CaringOnDemand, LLC et al v. Ventive LLC
Filing
51
ORDER denying 47 Motion for Reconsideration. Signed by Judge Beth Bloom on 7/18/2018. See attached document for full details. (ail)
UNITED STATES DISTRICT COURT
SOUTHERN DISTRICT OF FLORIDA
Case No. 18-cv-80211-BLOOM/Reinhart
CARINGONDEMAND, LLC
and AVIOR SCIENCES, LLC,
Plaintiffs,
vs.
VENTIVE LLC,
Defendant.
ORDER
THIS CAUSE is before the Court upon Plaintiff’s1 Motion for Reconsideration of Order
Compelling Arbitration and the Appointment of an Arbitrator, ECF No. [47] (the “Motion”).
The Court has carefully considered the Motion, the record in this case, and is otherwise fully
informed. For the reasons that follow, Plaintiff’s Motion is denied.

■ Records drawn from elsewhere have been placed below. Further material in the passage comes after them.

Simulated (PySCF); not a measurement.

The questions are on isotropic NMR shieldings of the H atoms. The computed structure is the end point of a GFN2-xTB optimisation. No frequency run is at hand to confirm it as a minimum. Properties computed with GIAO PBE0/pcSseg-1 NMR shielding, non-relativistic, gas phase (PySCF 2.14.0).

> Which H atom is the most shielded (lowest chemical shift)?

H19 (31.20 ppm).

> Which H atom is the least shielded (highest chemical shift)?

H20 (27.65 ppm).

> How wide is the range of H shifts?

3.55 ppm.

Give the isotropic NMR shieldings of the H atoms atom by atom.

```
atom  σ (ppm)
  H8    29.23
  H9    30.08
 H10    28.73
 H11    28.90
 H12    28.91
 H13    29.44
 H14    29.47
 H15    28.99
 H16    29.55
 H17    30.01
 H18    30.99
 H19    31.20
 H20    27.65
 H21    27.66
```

“[T]he courts have delineated three major grounds justifying reconsideration: (1) an
intervening change in controlling law; (2) the availability of new evidence; and (3) the need to
correct clear error or prevent manifest injustice.” Williams v. Cruise Ships Catering & Serv.
Int’l, N.V., 320 F. Supp. 2d 1347, 1357-58 (S.D. Fla. 2004) (citing Sussman v. Salem, Saxon &
Nielsen, P.A., 153 F.R.D. 689, 694 (M.D. Fla. 1994)); see Burger King Corp. v. Ashland
Equities, Inc., 181 F. Supp. 2d 1366, 1369 (S.D. Fla. 2002). “[R]econsideration of a previous
order is an extraordinary remedy to be employed sparingly in the interests of finality and
conservation of scarce judicial resources.” Wendy’s Int’l, Inc. v. Nu-Cape Const., Inc., 169
1
This Motion is only filed on behalf of Plaintiff CaringOnDemand, LLC and not on behalf of Plaintiff
Avior Sciences, LLC. See ECF No. [47].
Case No. 18-cv-80211-BLOOM/Reinhart
F.R.D. 680, 685 (M.D. Fla. 1996); see also Campero USA Corp. v. ADS Foodservice, LLC, 916
F. Supp. 2d 1284, 1290 (S.D. Fla. 2012). “A motion for reconsideration should not be used as a
vehicle to present authorities available at the time of the first decision or to reiterate arguments
previously made.” Z.K. Marine Inc. v. M/V Archigetis, 808 F. Supp. 1561, 1563 (S.D. Fla.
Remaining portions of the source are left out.